How fast can technologies grow?

Velkommen til lunsjseminar med Jessica Jewell, Professor II ved CET og førsteamanuensis ved Chalmers University.

Wind turbines
Foto/ill.:
Dimitri Anikin/Unsplash

Hovedinnhold

Arrangementet foregår på engelsk:

How fast can technologies grow? And can late-comers grow faster than frontrunners?

In her talk Jewell will present the article National growth dynamics of wind and solar power compared to the growth required for global climate targets, co-authored with Cherp, Vinichenko, Tosun & Gordoin, published in Nature Energy 6 this year.

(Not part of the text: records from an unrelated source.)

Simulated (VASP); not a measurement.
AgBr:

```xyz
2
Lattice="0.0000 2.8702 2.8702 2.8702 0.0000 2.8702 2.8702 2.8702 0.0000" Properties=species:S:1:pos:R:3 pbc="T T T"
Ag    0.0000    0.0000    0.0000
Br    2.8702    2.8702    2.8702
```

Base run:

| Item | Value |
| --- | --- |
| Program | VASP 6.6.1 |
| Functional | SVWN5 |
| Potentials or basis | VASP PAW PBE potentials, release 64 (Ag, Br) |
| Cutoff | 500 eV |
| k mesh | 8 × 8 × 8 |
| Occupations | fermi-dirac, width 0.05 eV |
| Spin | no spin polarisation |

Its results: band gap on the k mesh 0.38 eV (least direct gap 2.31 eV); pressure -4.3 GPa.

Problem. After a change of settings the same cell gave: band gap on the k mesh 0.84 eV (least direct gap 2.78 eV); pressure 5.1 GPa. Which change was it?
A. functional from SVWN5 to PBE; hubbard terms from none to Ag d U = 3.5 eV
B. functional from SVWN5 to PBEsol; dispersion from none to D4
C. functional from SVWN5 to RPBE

Climate mitigation scenarios envision considerable growth of wind and solar power, but scholars disagree on how this growth compares with historical trends. Here we fit growth models to wind and solar trajectories to identify countries in which growth has already stabilized after the initial acceleration. National growth has followed S-curves to reach maximum annual rates of 0.8% (interquartile range of 0.6–1.1%) of the total electricity supply for onshore wind and 0.6% (0.4–0.9%) for solar. In comparison, one-half of 1.5 °C-compatible scenarios envision global growth of wind power above 1.3% and of solar power above 1.4%, while one-quarter of these scenarios envision global growth of solar above 3.3% per year. Replicating or exceeding the fastest national growth globally may be challenging because, so far, countries that introduced wind and solar power later have not achieved higher maximum growth rates, despite their generally speedier progression through the technology adoption cycle.

 

About the speaker:

Jessica Jewell is an Associate Professor in Energy Transitions at the Department of Space, Earth and Environment at Chalmers University and a Professor II at the Centre for Climate and Energy Transformation at the University of Bergen. Her research focuses on the feasibility of climate action and quantifying the dynamics and mechanisms of energy transitions using a variety of disciplinary approaches and methods.